Obviously, the Space Regency people needed some kind of external enemy within the asteroid family, willing to throw rocks around and thereby keep Mr. Darcy in business. The obvious answer was Space French people, which didn’t work for me. Instead, I invented Helles as a culture which spun off from the Space Regency after deciding it was more interested in the civilizations that influenced the Regency than in the Regency itself. Basically, they wanted to be Space Greeks rather than Space Georgians.

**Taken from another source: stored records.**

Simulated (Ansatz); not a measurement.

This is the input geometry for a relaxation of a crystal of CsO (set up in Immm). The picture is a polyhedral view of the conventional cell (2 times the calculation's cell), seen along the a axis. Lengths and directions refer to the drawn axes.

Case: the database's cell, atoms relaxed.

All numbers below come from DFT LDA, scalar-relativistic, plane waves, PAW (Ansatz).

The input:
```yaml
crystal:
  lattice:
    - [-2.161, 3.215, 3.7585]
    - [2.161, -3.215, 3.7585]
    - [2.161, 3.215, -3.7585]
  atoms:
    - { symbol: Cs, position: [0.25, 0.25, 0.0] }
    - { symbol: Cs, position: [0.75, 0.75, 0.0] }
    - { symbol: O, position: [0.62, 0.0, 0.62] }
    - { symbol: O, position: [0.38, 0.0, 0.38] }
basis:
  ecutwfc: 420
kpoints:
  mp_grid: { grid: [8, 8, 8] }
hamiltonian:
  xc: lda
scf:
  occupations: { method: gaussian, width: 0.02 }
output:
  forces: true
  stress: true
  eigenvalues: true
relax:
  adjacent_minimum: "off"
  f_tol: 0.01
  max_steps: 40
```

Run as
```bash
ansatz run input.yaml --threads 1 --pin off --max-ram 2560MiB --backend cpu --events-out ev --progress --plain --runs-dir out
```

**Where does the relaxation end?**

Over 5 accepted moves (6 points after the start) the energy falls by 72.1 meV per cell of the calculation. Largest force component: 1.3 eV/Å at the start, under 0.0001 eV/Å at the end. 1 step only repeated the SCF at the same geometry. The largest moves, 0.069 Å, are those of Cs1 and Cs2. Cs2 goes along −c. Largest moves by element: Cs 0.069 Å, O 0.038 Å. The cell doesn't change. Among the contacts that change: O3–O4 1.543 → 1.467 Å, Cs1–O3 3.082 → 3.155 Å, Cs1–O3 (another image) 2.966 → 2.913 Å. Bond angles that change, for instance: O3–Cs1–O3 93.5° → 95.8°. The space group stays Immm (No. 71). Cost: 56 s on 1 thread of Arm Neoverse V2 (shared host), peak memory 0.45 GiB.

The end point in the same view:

I didn’t want Darcy to be a Captain Darcy or a Commander Darcy (or a Grand Moff Fitzwilhuff Darcy), just Mr. Darcy. So I made him a privateer, and decided that Terra was very jealous about anything resembling a Navy among its colonies. This turned out to be important to the plot later. Elizabeth needed to see him at work early on, and making her a Parliamentary backbencher was the easiest way to arrange that. I wanted something similar to the Pemberley reveal, showing a kinder, gentler Darcy and a less military side to his dreaded superweapon, so his warship turned out to have been originally designed as a generation ship to ferry people (and Terrestrial ecosystems) to other worlds. Darcy, destroyer of worlds, proved to also be a man who grows apple trees with robins in them. This in turn meant that there was someplace the Space Regency people were supposed to be going, rather than just hanging around the Kuiper Belt indefinitely. That gave me some more pieces of plot, plus an angle for the sequels.
By this point, as you may have gathered, the setting was not remotely “a long time ago in a galaxy far, far away.” More like “somewhere in our solar system, a hundred plus years into our future.” But the naming convention of the marcher-ships was one last detail that I owed to Star Wars. The actor behind Tarkin once joked that if he had named the battle station in the movie, he would have used a tombstone epitaph, like Monrepos (Mon Repos/My Repose) or Dunroamin (Done Roaming). So Darcy’s ship became the Last Repose, another of its class became the End-of-Line (“Done Roaming” by way of Tron), and eventually other marcher-ships gained equally genteel and ominous names like the Blue Ruin and the Pallbearer.
You can extrapolate an awful lot from a silly question like: “What if Mr. Darcy went around blowing up planets?”